The CIAA has finally arrived.
The 65th annual Central Intercollegiate Athletic Association Men's and Women's Basketball Tournament took over the Queen City last week as the five-day tournament returned for its fifth year in Charlotte. The CIAA is the premier basketball conference for Historically Black Colleges and Universities. Over the years, it has evolved from a regional basketball event to a national destination for upwardly mobile African-Americans.
So, if the conference is in its fifth year of operation, why has it finally arrived? Because the city of Charlotte finally got over itself and realized what we've been saying all along: The college-educated black folks who attend CIAA are here for a cultural experience that includes networking, socializing, spectatorship and fellowship.

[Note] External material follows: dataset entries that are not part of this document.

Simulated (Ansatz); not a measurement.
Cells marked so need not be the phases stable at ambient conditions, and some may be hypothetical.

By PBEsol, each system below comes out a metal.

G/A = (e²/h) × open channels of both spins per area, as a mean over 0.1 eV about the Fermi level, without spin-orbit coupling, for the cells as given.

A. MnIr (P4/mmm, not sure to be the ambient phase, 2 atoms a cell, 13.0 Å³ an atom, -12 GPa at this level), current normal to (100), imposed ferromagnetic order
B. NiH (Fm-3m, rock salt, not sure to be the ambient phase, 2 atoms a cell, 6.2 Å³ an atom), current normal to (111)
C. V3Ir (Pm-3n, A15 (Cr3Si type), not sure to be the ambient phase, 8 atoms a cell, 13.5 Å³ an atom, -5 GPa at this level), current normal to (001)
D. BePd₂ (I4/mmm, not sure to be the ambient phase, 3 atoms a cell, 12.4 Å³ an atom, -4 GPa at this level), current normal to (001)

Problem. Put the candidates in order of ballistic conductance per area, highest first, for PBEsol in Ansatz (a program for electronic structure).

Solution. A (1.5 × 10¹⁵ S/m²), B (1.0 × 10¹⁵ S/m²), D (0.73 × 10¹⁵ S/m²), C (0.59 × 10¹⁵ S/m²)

The trepidation with which Charlotte greeted the CIAA conference in 2005, when it first arrived, has largely been replaced by open arms, with local businesses and venues literally rolling out the red carpet for attendees.
Some would argue that Charlotte businesses were so jovial and welcoming because of declining dollars throughout the year due to the recession. There is money to be made during the tournament, which has been consistently proven, even during rough economic times. According to the conference Web site, CIAA accounted for the direct spending of more than $25 million and a total economic impact of $38.2 million dollars over the one-week period in 2009. Neither the recession nor bad weather kept the dollars from rolling into the city during last year's tournament.
This year's tournament had even more events and much better weather, so the anticipated economic impact is tremendous from this year's receipts. According to veteran music/event promoter Michael Kitchen of The Sol Kitchen: "Last year ... even though there were a lot of people here, some promoters felt the heat because there were fewer attendees than during previous years. Those that came spent less money. This year was much better ... people came out in droves because the weather was much improved, which helped to make this year's tournament one of the best ever financially and socially."
April Garrett, 31, a visitor from Miami shares Kitchen's sentiment: "I went to North Carolina A&T, so I always attended the conference. In Raleigh, everything was spread out and there wasn't a lot to do. This year's conference is the best because there was so much going on -- parties and events -- and Charlotte is such a nice city." First-time attendee, Craig Robinson, 31, of Washington, D.C., said, "I came down because I heard a lot about it from my friends. I think it's cool because the conference has a small-time flavor to it, but it is a major event. It is great to see African-Americans coming together to support HBCUs, and you can't beat the networking. Everyone is getting along, which is great."
Basketball games and CIAA-sponsored events were buoyed by affairs hosted by celebrities and entrepreneurs. Rick Ross, Allen Iverson, Greg Oden, Melanie Fiona, Michael Vick, Lil Kim, Doug E. Fresh, Chuck Brown and MC Lyte were among the personalities in attendance who either hosted or performed.
Perhaps the most anticipated celebrity party of the weekend was Taylor Massey Entertainment's party at the Ramada Hotel at Woodlawn, hosted by Diddy. The event was well attended and had lots of buzz and energy, recovering nicely from a shaky start due to organizational challenges.
While most people enjoyed the tournament, there were some complaints. Garrett disliked her stay at The Blake Hotel. The conference was also marked by traffic jams in Uptown, particularly on Saturday night.
Promoter George Spencer is concerned about the infrastructure in downtown, especially from 2nd to 7th streets. "There needs to be a better job of handling the traffic. Providing alternate routes and transportation options is something the city can work on. For example, keeping the rail open later or providing additional public transportation via shuttles would be invaluable to attendees and help alleviate traffic concerns," he said.
Uncovered parking, like that at the nightclub 935 and the Ramada, also needs to be better managed. When promoters are expecting hundreds of attendees, there needs to be a parking plan in place.
In addition, although the parties seem to get better each year, they are still marred by novice issues like ticket problems. Part of the reason for buying tickets in advance is to avoid standing in line. Unless there is a capacity issue, advance ticketholders should not be standing in line with folks waiting to purchase tickets.
CIAA is clearly a national destination and next year is the last year on the contract. Just as the tournament appears to be hitting its stride, there have been rumblings about cities like Atlanta and Washington, D.C., making a major push to win the tournament.
This year, a perfect storm occurred -- decent weather, great venues, positive attitudes, packed parties, veteran promoters, world-class talent and discretionary income made for a great 2010 conference. Is this enough for the Queen City to do what it takes to keep CIAA in Charlotte? Only time will tell.